Saturday, June 15, 2013

Drupal behind heavy doors

We just upgraded the largest daily newspaper in Israel, "Israel Hayom" (www.israelhayom.co.il), to the Drupal platform.
Drupal is a great CMS which suits the data structure very well and allows us, the developers, to hand off much of the controls to the editors and site administrators, with lots of very cool features and great user experience. On the contrary, when it's comes to delivering pages and content to the end-users, Drupal may not be the best solution. Direct access to Drupal can result in a very weak performance while every content request can become an obstacle.


Our team approach was to put Drupal “Behind heavy doors”. Which means, no content request will be granted a direct access to Drupal, but ours. We’ve divided our solutions into two parts: one solution for the static content and one solution for the interactive, dynamic content.


Most of the news content on the website today is presented as static, and the best solution for delivering static content is done by caching. All the static content as articles, opinions, etc. is being cached as HTML pages. Our solution for improving static web pages performance with Drupal is divided into two layers:
 The first layer which the end-users come across is an Akamai CDN. Akamai is a few thousand servers spread globally and caches HTML pages by URL path, each page is assigned a high TTL (Time To Live) of one week. This process requires a lot of caching but if a new page is delivered or the cache has cleared, the request will pass on to the next layer of the solution.
 The second layer is a Ngnix used as a reverse proxy server which saves all the static pages as HTML and never clears the cache. Each submission (Insert or update) of any content on the website by an editor will automatically be “pushed" to the server. The caching action is reduced by only occurring on content submissions and not on content requests. This is what makes the Drupal server impermeable (almost :-)) for end-users requests.
To find out how we solved immediate content updates on Akamai, please click here.
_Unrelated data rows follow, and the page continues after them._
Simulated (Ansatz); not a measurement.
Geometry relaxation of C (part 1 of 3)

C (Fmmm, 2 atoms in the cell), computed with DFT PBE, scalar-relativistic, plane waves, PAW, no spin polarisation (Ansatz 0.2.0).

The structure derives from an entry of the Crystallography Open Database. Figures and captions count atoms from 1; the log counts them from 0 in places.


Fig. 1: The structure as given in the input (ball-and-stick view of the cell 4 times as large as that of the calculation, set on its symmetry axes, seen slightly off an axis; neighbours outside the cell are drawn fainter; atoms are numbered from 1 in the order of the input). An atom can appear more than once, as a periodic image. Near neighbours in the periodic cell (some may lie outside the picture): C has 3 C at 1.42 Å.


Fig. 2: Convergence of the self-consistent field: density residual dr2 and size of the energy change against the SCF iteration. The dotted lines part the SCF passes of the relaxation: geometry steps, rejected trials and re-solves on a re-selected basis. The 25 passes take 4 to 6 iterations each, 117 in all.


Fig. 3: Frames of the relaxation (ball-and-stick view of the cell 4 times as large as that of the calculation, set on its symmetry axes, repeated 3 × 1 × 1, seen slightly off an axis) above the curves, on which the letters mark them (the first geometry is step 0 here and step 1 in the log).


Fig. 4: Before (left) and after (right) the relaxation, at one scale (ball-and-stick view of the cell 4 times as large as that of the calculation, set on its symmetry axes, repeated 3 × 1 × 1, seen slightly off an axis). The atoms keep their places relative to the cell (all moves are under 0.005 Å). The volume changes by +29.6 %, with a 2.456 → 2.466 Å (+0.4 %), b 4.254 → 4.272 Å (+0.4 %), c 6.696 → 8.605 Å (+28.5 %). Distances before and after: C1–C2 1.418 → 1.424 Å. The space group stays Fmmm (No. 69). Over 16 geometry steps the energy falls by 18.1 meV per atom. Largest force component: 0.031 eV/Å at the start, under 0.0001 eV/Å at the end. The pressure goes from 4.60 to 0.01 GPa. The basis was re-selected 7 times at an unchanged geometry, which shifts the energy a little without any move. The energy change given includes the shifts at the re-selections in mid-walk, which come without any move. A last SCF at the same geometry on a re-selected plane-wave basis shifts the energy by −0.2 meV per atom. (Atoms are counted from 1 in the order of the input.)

The website is made out of a variety of both Static and Dynamic pages.
Any list of content used in combination with user selection options, as filtering, sorting, search module or even just using a pager, will automatically become an interactive page with dynamic content, which does not use cache system.
To resolve the fact that we cannot cache those pages as HTML, we built two corresponding systems:
 The first one is a NodeJS / MongoDB server, which synchronizes all the content. On each submission we store a content-object with the relevant data on the MongoDB, ready to be retrieved at any time. On the other side we structure a data API for querying the data-objects, by passing fields, filters, sorts, etc. (This API is also serves all of our external providers like mobile devices, smartTV, etc.). At this point, we turned all the dynamic pages in the website (These are usually built with Views module), to a client-side JS rendering mechanism with AJAX and a template engine (aka Backbone.js + Mustache) that interact with the end-users, and dynamically querying the API which has super fast response time. (www.israelhayom.co.il/archive/articles).
 The second system is an Apachesolr server which holds similar objects and ready to query any searches initiated by the end-users, from the website, mobile device or smartTV.


As you can see, direct access for users request is not occurring to the Drupal server, the routing system or database. All of the complex processes are fully controlled, maintained and performed at the background while they are out of reach or Behind heavy doors”.